December 21, 2016

THE NEARNESS OF THE NATIVITY:

CHRISTMAS AND THE DIVINE PROXIMITY (George Weigel, 12 . 21 . 16, First Things)

Loneliness is the modern predicament and it's getting worse. I was recently in New York, and as walking is the only way get around traffic-choked Manhattan, I hoofed it. And what powerfully struck me is how isolated the denizens of the Concrete Jungle are--and are by choice. For the vast majority of people you bump into (sometimes literally) on the sidewalks of New York are living inside their own reality: Pod World, I started calling it when the iPod was all the rage. Today, there are very few New York pedestrians to be found without ear buds of some sort stuck into their heads. The iPod is ancient history, but the buds are still there, and so is the isolation.

Social media is no antidote to this isolation, for tweets or Facebook postings (not to mention comment threads beneath online articles) are not substitutes for real conversation. In many cases, I fear, they intensify the loneliness and the self-absorption from which it often springs.

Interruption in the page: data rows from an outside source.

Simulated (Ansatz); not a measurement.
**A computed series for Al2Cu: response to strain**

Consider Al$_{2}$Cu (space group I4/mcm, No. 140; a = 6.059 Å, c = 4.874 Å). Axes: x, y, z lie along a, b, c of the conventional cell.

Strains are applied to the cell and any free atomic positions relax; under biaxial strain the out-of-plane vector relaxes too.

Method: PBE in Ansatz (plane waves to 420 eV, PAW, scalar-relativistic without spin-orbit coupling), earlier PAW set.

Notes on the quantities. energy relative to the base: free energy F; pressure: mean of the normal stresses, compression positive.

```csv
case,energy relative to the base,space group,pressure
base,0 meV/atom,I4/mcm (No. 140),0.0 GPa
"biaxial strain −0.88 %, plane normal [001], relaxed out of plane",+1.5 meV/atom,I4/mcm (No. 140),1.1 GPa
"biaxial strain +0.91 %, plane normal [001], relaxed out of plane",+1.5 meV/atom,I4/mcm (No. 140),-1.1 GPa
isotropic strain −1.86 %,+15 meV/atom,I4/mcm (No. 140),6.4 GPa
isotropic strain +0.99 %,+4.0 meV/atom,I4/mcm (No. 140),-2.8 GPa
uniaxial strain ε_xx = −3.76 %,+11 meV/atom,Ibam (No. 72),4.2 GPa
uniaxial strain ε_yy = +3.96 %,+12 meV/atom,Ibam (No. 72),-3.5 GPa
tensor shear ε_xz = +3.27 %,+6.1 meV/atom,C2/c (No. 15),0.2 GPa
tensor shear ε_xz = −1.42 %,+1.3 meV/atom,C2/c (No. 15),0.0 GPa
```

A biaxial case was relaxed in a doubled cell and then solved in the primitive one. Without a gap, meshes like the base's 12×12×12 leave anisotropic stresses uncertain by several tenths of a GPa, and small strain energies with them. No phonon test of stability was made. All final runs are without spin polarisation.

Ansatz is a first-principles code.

Christmas reminds us what Christians have to say to this pervasive loneliness. We say "God is with us," as throughout the Christmas season we celebrate the divine answer to the Advent plea, "O come, o come Emmanuel." That plea did not go unrequited. We see the answer to it in the crèches in our homes. God is with us, not in awe and majesty, but in that most accessible of human forms, the baby who reaches out for our embrace.